Matrix multiplication - Different behaviors in different devices

I am experimenting opencl with examples from the book OpenCL in Action. I found different behaviors on different devices. Below is the kernel code about matrix multiplication I am in trouble with.

__kernel void matrix_mult(__global float4 *a_mat, 
      __global float4 *b_mat, __global float *c_mat) {

   float sum;

   int num_rows = get_global_size(0);
   int vectors_per_row = num_rows/4;
   int start = get_global_id(0) * vectors_per_row;
   a_mat += start;
   c_mat += start*4;

   for(int i=0; i<num_rows; i++) {
      sum = 0.0f;
      for(int j=0; j<vectors_per_row; j++) {
         sum += dot(a_mat[j], b_mat[i * vectors_per_row + j]);
      }
      c_mat[i] = sum;
   }
}

I tested with AMD GPU, Intel GPU and Intel CPU. All three devices can complete the kernel if the matrix size is 1024x1024 (the kernel is executed with global size set to 1024). However, if I increase the matrix size to 2048x2048 (the kernel is then executed with global size set to 2048), although the AMD GPU and Intel CPU can complete gratefully, the execution of the kernel using Intel GPU hanged without return.

The issue seems devices specific. If I commented out the line inside the for loop (i.e. the line with sum+= dot…), then Intel GPU can complete the kernel execution.

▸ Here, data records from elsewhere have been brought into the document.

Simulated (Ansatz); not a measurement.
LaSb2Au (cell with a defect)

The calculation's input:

I wonder the issue may be related to the conflict of global memory access of a_mat and b_mat across different processing elements.

May any experts offer me any advice to figure out a solution?

I got advice from Intel that the GPU hardware I am using is no longer supported by Intel Studio 2019. My issue is likely hardware compatibility matter. This case can be closed.